‘We just happen to be black’

A talk with Joan Myers Brown, pioneer and founder of the dance troupe Philadanco

Joan Myers Brown

Joan Myers Brown

Joan Myers Brown should feel a little more comfortable these days.

The executive artistic director and founder of Philadanco, a 32-year-old dance ensemble from Philadelphia composed largely of African Americans, saw her group designated in January as a resident of the new, state-of-the-art Kimmel Center for the Performing Arts in downtown Philly.

“Our other facilities were adequate, but the attention about being in a new facility [helps], and we can now select dates for our concerts more amenable to ticket sales. Before that, we had to wait for whatever dates were left,” says Brown wryly from her studio/office back East.

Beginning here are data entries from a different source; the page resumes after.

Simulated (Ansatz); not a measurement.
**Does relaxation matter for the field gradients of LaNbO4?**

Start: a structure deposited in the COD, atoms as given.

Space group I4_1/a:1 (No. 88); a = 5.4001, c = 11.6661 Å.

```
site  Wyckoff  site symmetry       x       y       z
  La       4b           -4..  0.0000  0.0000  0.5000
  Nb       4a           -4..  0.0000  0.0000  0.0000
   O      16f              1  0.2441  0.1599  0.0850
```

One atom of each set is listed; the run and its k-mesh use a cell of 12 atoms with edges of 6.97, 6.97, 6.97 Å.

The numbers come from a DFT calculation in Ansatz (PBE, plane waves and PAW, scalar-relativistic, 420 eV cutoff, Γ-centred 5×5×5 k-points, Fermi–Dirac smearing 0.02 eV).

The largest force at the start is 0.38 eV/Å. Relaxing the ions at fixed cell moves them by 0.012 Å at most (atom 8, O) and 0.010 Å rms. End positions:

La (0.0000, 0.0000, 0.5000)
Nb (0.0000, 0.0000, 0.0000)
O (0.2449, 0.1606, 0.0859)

A lifetime lover of dance, Brown has struggled for decades to maintain funding for her group, one of among 46 dance groups in Philadelphia. It’s a difficult funding area of the arts, she tells me, and her dancers often leave for the brighter lights of nearby New York.

“I think passion has left a lot of the field. Dancers used to love to get on stage and dance however they could. Now the first question is, ‘How much am I getting paid?'”

Having served on a broad range of regional and national organizations, as well as founded an International Conference of Black Dance Companies, Brown was honored two years ago as one of the “Dance Women: Living Legends” during a four-day series sponsored by New York-area presenters who honored five African-American pioneer women who had founded modern-dance companies.

“If I’m a pioneer, I’m looking for my horse and wagon ‘cause I need some help to get though this,” she laughs. “I’m not privy to a lot of the major grants. It’s still tough to get ahead. Dance is underfunded, and black companies are still at the bottom of the totem pole unless you’re hot right then.”

When asked whether she thinks racism still exists in her field, her answer is immediate.

“I don’t think it, after 30 years I know it,” she says wearily. “Most black groups don’t have access to major funding, don’t get promoted or presented in major houses. Things haven’t changed that much. There are still only one or two African Americans in most ballet companies or in major works on Broadway. The work is not really out there for all dancers of color. … It’s all about access.”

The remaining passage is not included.